Boris Johnson’s Northern Ireland to Scotland bridge plan axed amid spending clamp down

Boris Johnson's controversial plan to build a tunnel linking Scotland with Northern Ireland has been ditched as the UK Treasury clamps down on spending.

An unnamed government official with knowledge of Treasury spending negotiations told the Financial Times that the Prime Minister 's plans are “dead, at least for now”.

The decision comes as the chancellor, Rishi Sunak, conducts a spending review before presenting his autumn budget on October 27.

Mr Johnson had repeatedly talked up the idea of linking Portpatrick in the south-west of Scotland with Larne, a distance of 23 miles.

The UK Government last year commissioned the chairman of Network Rail, Sir Peter Hendy, to come up with ideas to improve connections between the four home nations.

And due to the physical separation of Northern Ireland to the mainland, the most ambitious proposal being considered was a “fixed link” to Scotland.

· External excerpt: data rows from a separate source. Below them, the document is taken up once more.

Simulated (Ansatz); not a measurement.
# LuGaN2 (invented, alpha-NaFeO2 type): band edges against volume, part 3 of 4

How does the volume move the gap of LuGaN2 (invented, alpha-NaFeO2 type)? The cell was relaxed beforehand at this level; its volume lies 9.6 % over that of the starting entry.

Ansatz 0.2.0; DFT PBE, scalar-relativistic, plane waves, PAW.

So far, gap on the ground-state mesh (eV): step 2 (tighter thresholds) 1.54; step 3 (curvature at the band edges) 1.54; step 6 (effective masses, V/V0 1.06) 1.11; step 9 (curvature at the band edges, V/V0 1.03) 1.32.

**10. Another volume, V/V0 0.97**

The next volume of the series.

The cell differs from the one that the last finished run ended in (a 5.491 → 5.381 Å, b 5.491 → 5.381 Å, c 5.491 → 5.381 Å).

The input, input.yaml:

Experts had warned the depth of the Irish Sea and the presence of dumped munitions would cause problems for any crossing.

Some had dismissed the idea as a “vanity project” with critics claiming the cost of bridging the 20 mile-long North Channel - a busy shipping lane known for rough seas - would be astronomical.

The project could cost a reported £20 billion, although Mr Johnson has previously said it would “only cost about £15 billion”.

Earlier this year, Scotland’s former Transport Secretary Michael Matheson said the link could end up costing £33bn and he predicted it would not happen in the Prime Minister’s lifetime.

The proposed link was described as the “ world’s most stupid tunnel ” by Mr Johnson’s former chief adviser Dominic Cummings in July.

Infrastructure Minister Nichola Mallon previously said Stormont would be happy to accept the vast amount of money required for Boris Johnson’s project, but added: “We won’t be squandering public money on Tory manifesto obsessions.”

DUP MP Sammy Wilson, whose seat East Antrim would host the Northern Ireland end of the tunnel, said: "The important thing is to make sure that we are economically and constitutionally connected – that is far more important than a physical connection."

A Government spokesman declined to tell the FT if the project would survive the chancellor's spending review but added that “boosting connectivity across the UK and improving transport infrastructure are at the heart of our ‘levelling-up’ agenda”.